I never seem to remember just how nasty some herb powders taste.
Kava Kava for instance.. Ive sucked it down hundreds of times. Its great, but it can be nasty. you know its doing its job when your belly is full, your mouth is numb and..well everything changes. Its a great alternative to drinking liquor and coffee.
ive been so wired up and stressed out.

Current Mood: exhausted
Monday, April 28th, 2003
9:12 pm
oh shit im stupid!
haahh ever get that feeling? I royally fucked that last entry without spell checking.. sometimes I type so fast that my thoughts are going a mile a minute and tend not to check what I wrote a moment before.
Im so excited about the prospect of going and killing myself!! YAY!
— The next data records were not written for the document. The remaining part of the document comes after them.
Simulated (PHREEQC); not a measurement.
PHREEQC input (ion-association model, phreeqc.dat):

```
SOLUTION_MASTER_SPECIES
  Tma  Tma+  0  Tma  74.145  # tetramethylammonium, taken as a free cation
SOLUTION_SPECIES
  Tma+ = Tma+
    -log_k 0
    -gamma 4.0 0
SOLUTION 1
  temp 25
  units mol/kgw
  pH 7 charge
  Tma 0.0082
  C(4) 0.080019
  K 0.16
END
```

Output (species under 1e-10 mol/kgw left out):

no seriously, I have so many places to see..and things to do. I worry about the job, Will I pass my Probation period? I dont know. I fucked up royally today. I missed a major meeting with my department and the outside people and programs who fund.
My boss didnt say a word ..in fact Im sure that the meeting hinged re: my work. I was clued in by someone who attended.
They knew where I was. I just hope I dont get stung for not attending.
I know my position isnt a easy one to be doing. Hell, everyone knows its not a easy task managing the sheer amount of information I work with. I stress out. and I am vocal. I need to learn to be quiet.
Im anal retentive about it. I'll admit it. I want to please my boss, and those around me with hopping on the task requested, but often times I feel that I dont hit the mark when it comes to my own "job description" Its accomplished by pulling my hair out, crying and extreme exhaustion. I dont know how much longer I can actually do this. I hope that things change. Although I see it moving foward..its not quick enough.
Its amazing to myself of the things I've done, what i am capable of. And then I am amazed at the lack of control I have. personal control of myself. I know why, I am..what I am. I know why abusers abuse, and I know why I abused myself.
Escape-ism at its best. Self-abuse hurts no one. Just you. karma and everything else in your life.
I am so lucky in the fact that I didnt have to deal with the morality bullshit, in which I see many of my friends struggle to grasp.I stand back in awe and honor of others who cross my path, along with the surroundings. for me..they are treasures to look back at with pleasure of the ultimate kind. Joy.

Current Mood: grateful
8:20 pm
wow..memories...2 years later.
Well..its approx. 8:22pm In New York.
leave me be::headbangs::
Sanitarium..just leave me aloneeeee.. just leave me alone..mother fuckkkkkerrr!! .. man i miss seeing them play live.
I so appreciate the musicians who can do what I can not. Im stuck writing and being a manic stressed out, moody drawing artist. Expand I should..right?..lol i do, I have. I also just dont feel like telling to much at the moment.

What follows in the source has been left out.